The climate change issue has collapsed. The public has moved on. The skeptics won.
You hear some variation on this refrain here and there as the climate hysteria industry goes full froth in tandem with the gradual release of the Intergovernmental Panel on Climate Change (IPCC) Fifth Assessment Report. You hear it at grassroots gatherings. You read it on blogs.
David Harsanyi has stated it most boldly at The Federalist, declaring the debate is over and environmentalists lost. Commenting on a frustrated President Obama and his fetish for the rule of the executive pen, Harsanyi says the climate change movement has suffered a rout.
But really, after all these years admitting that executive power is the only way to move (tepidly) forward on environmentalist policy is basically admitting defeat. Has there ever been a movement that’s spent as much time, energy and treasure and gotten so little in return? I suspect there are three reasons for this failure: 1. It’s difficult to fight basic economics. 2. On energy, Americans, despite what they say, have no desire to try (nor should they). 3. It’s getting more difficult, not less, to believe environmental doom and gloom.
Viewed narrowly, Harsanyi’s notion has some salience. But expand the scope of the climate issue just a little, and this notion becomes pure delusion.
The idea that environmentalists have been thrashed in the climate change debate is not devoid of merit. Facts are pigheaded things and they have done little (when they haven’t been fudged) to grease the climate change movement’s momentum. Dire predictions go unfulfilled. Temperature trends refuse to trend correctly. Extreme weather pops a Valium. Al Gore goes from A-list Hollywood celeb to B-list ass clown, albeit a very rich one, in large part on the backs of taxpayers via green energy subsidies. For almost two decades the earth has stubbornly spurned compliance with the computer climate modeling maps of doom. All despite massive increases in atmospheric CO2.
Environmentalists wring their hands over this climatic heresy. They scramble to save their computer models, to explain the earth’s confounding resilience and its profound stability in the face of human tampering. You can almost hear them thinking: “Why can’t you just die?”
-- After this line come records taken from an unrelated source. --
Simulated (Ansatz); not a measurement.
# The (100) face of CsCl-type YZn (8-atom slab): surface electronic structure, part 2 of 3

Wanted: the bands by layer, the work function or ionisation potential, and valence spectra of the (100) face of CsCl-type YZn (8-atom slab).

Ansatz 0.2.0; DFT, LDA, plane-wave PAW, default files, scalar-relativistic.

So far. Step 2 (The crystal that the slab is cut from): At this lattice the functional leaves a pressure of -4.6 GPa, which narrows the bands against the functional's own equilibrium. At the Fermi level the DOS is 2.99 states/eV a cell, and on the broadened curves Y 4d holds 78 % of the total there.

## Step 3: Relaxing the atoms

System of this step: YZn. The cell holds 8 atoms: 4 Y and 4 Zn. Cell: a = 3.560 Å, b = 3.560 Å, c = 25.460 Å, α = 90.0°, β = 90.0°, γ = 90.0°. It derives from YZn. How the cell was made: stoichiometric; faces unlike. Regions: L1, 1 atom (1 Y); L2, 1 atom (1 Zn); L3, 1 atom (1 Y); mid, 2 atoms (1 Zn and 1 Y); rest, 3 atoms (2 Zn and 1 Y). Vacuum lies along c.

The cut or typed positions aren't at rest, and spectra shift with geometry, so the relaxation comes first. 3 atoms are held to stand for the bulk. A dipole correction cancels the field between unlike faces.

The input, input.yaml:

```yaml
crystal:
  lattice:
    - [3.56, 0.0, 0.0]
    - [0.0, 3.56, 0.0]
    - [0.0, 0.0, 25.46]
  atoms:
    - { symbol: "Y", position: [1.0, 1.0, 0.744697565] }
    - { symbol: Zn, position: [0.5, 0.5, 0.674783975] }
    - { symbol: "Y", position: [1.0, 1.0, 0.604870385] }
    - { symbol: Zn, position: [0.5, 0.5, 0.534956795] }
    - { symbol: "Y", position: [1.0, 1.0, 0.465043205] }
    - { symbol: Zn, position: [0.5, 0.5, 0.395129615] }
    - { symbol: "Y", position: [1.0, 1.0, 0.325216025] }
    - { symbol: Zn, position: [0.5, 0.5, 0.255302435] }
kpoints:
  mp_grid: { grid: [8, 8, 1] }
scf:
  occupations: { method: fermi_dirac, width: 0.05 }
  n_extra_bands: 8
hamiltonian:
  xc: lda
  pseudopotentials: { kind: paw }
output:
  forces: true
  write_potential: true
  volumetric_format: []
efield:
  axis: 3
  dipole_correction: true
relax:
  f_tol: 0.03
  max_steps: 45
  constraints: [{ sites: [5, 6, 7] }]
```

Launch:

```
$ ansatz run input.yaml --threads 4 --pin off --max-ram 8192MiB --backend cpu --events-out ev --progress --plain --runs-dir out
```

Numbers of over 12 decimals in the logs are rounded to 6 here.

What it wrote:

Yet climate change devotees have no reason to fret. Despite the wishful decrees of skeptics, they have ample reason to celebrate. For the climate change movement has suffered not a defeat; instead they have won a decisive victory. The date of that victory can be precisely identified: April 2, 2007. On that day, a date which will live in absurdity, the Supreme Court deemed carbon dioxide, the lifeblood of the planet, a pollutant. The ruling granted the Environmental Protection Agency far-reaching and discretionary power to regulate CO2 (under the Clean Air Act) and any human activity that spews it.
That victory was reinforced on April 29, 2014, when the highest court upheld the EPA’s authority to regulate emissions from coal-fired power plants that drift across state lines. The decision virtually inoculates the EPA from legal challenges as it prepares stiff regulatory strategies to fight global warming. Science be damned.